Only five states receive Race to the Top funding, which has provided resources to link the pupil test data with other data such as teachers and higher education files. Although Connecticut did not receive this funding, we were still able to obtain necessary data. We did this by approaching five local education agencies (i.e., school districts), and all agreed to assist us in investigating pupils’ achievement patterns in classes taught by graduates of our teacher preparation program. We obtained a total of 49,402 data records from these five districts. It is important to note further that these five districts were not selected through random sampling, but data were collected from an intentional, convenience sample of districts that employed a high number of alumni from the UI, as determined by a previous study by Yakimowski and colleagues (2010). The third- through eighth-grade pupil data from the 2007–2008 and 2008–2009 school years were then validated and matched. Of further note is that testing these hypotheses required clean and comparable data across years. Connecticut had been administrating its statewide testing program since the early 1980s. This testing program went through four significant revisions during that time. The comparability across each significant revision was not possible. Additionally, because of changes to federal legislation, this state replaced its testing program and joined one of two state consortia involved with developing, piloting, and adopting for use a new assessment (i.e., Smarter Balance). At this time, longitudinal data were still not available on this new assessment.

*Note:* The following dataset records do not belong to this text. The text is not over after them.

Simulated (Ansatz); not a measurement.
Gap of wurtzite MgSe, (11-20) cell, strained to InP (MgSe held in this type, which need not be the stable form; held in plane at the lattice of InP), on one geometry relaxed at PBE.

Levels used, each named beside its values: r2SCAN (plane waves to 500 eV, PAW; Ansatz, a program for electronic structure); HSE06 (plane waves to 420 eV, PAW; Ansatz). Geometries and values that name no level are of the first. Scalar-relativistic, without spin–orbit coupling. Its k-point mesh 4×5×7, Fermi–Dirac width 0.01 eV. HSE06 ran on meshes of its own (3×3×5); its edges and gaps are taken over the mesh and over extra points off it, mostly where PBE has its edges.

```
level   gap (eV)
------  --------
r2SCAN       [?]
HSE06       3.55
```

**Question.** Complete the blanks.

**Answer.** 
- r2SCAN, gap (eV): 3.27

Individual pupil results from one of the state’s assessment programs were obtained for the same two academic years. Specifically, at the time of the research, public school pupils in grades 3–8 were required to [End Page 34] participate in a statewide test in Connecticut. The test assessed essential reading, writing, mathematics, and science skills, as identified in the state’s curriculum framework, focusing on content that pupils at each grade level can reasonably be expected to master. It was intended to fulfill the following purposes:
Set high expectations and standards for pupil achievement;
Test a comprehensive range of academic skills;
Disseminate useful test achievement information about pupils, schools, and districts;
Identify pupils in need of intervention;
Assess equitable educational opportunities; and
Continuously monitor pupil progress in grades 3–8 over time.
The curriculum frameworks help to identify the knowledge, skills, and understanding needed for pupils, as well as to provide guidance in designing curriculums for schools and districts (Connecticut State Department of Education 2008a).
We collected the individual pupil information on the state test including the overall raw scores for the total mathematics portion of the test and results from each of the five domains. These domain scores from the mathematics portion were for numerical and proportional reasoning (NP), geometry and measurement (GM), working with data: probability and statistics (DPS), algebraic reasoning: patterns and functions (AR), and integrated understanding (IU). We collected all information on the 25 strands that were spread across the domains (i.e., ma1 through ma25).
Numerical and Proportional (NP)
1. Place Value
2. Pictorial Representations of Numbers
3. Equivalent Fractions, Decimals and Percents
4. Order, Magnitude and Rounding of Numbers
5. Models for Operations
6. Basic Facts
7. Computation with Whole Numbers and Decimals [End Page 35]
8. Computation with Fractions and Integers
9. Solve Word Problems
10. Numerical Estimation Strategies
11. Estimating Solutions to Problems
12. Ratios and Proportions
13. Computation with Percents
Geometry and Measurement (GM)
15. Approximating Measures
16. Customary and Metric Measures
17. Geometric Shapes and Properties
18. Spatial Relationships
Working with Data: Probability and Statistics (DPS)
19. Tables, Graphs and Charts
20. Statistics and Data Analysis
22. Classification and Logical Reasoning
Algebraic Reasoning: Patterns and Functions (AR)
24. Algebraic Concepts
Integrated Understanding (IU) (May include content from one or more of the four domains)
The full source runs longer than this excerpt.